Universal access to preschool: achievements and gaps

Submission to the Review of the Universal Access National Partnership

The primary objective of the Universal Access National Partnership (UANP) is ‘to facilitate children’s early learning and development and transition to school, by maintaining universal access to, and improving participation in, affordable, quality early childhood education programs for all children’ (Department of Education, 2018). This objective is being achieved to a significant extent:

  • Most jurisdictions are close to or exceeding the UANP benchmarks for access, which means the vast majority of children are benefiting from preschool in the year before school. UANP reporting indicates 100% enrolment nationally and a clear trend of improvement across all performance indicators, including for equity groups (Department of Education, 2018). UANP enrolment figures may be overstated due to methodological discrepancies between jurisdictions, and figures in the Report on Government Services (RoGS) may be closer to actuals. According to RoGS figures, 90.1% of Australian children are enrolled, with the rate of enrolment across jurisdictions ranging from 83-100% (Productivity Commission, 2019). Despite these discrepancies, the trend of increasing enrolments holds across both datasets.
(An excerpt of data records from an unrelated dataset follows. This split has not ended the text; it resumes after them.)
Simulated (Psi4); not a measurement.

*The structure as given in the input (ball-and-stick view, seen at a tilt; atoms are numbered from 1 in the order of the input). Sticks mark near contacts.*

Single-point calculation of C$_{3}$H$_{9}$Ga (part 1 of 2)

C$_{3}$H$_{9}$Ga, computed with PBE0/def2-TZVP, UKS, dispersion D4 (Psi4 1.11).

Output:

  • While published UANP reporting does not track affordability, high levels of enrolment appear to indicate that preschool programs are affordable to the vast majority of Australian families. It is worth noting, however, that RoGs enrolment figures, which we believe to be closer to actuals, indicate that around 10% of children may be missing out on preschool in the year before school, and data show that many of these children come from target equity groups (Warren et al., 2016). Targeted programs implemented by jurisdictions to reduce or waive fees are addressing these gaps, and are instrumental in achieving affordability.
  • Evidence suggests that the UANP has improved the quality of education and care in the year before school. National Quality Standard (NQS) data show a clear trend of improvement across all early childhood education and care (ECEC) services since 2013 (ACECQA, 2019). The Australian Effective Early Educational Experiences (E4Kids) study found that gaps in ECEC quality for children from lower socio-economic status (SES) families, compared with children from higher SES families, narrowed as the study cohort got older (Torii et al., 2016). This is likely due to quality improvements in preschool programs as a result of increased investment under the UANP, and represents a significant policy outcome to improve equity (Torii et al., 2017).

Areas in which achievement is less clear, or where gaps remain, include:

  • Participation by equity groups shows a clear trend of improvement since the establishment of the UANP (Department of Education, 2018 & Productivity Commission, 2019). While participation for these groups is increasing according to enrolment trends, concerns remain about levels of attendance and genuine engagement in preschool (Warren et al., 2016). This is not reflected in the UANP indicators, but remains a key area for improvement.
  • Quality is critical to achieving the UANP’s primary objective, but not well measured in UANP reporting. The sole measure of quality that is tracked through indicators is the proportion of programs delivered by a degree-qualified early childhood teacher who meets National Quality Framework (NQF) standards. Educator qualifications are a useful benchmark to track, but a crude proxy for measuring quality (refer to question two for more detail).
  • A significant number of services are still not meeting quality standards, and gaps are concentrated in areas of disadvantage. While the majority of preschools are performing well across all quality areas, 5-15% of long day care services are still working towards the NQS, including 15% of services that do not yet meet the standard for educational program and practice (ACECQA, 2019). According to NQS data, over 40% of preschools not meeting the NQS are in low-SES communities (ACECQA, 2019).

In summary, top-line data show that the UANP is meeting policy objectives to a large extent. In terms of universal access, there is little doubt that the UANP is delivering significant benefits to Australian children and families. But gaps remain that limit our ability maximise outcomes for all children. The past decade has focused largely on access, affordability, and establishing the structural foundations of quality. The priority now must be on process quality – the practice of early childhood educators and the everyday experience of children in ECEC settings (Cloney & Fox, 2017).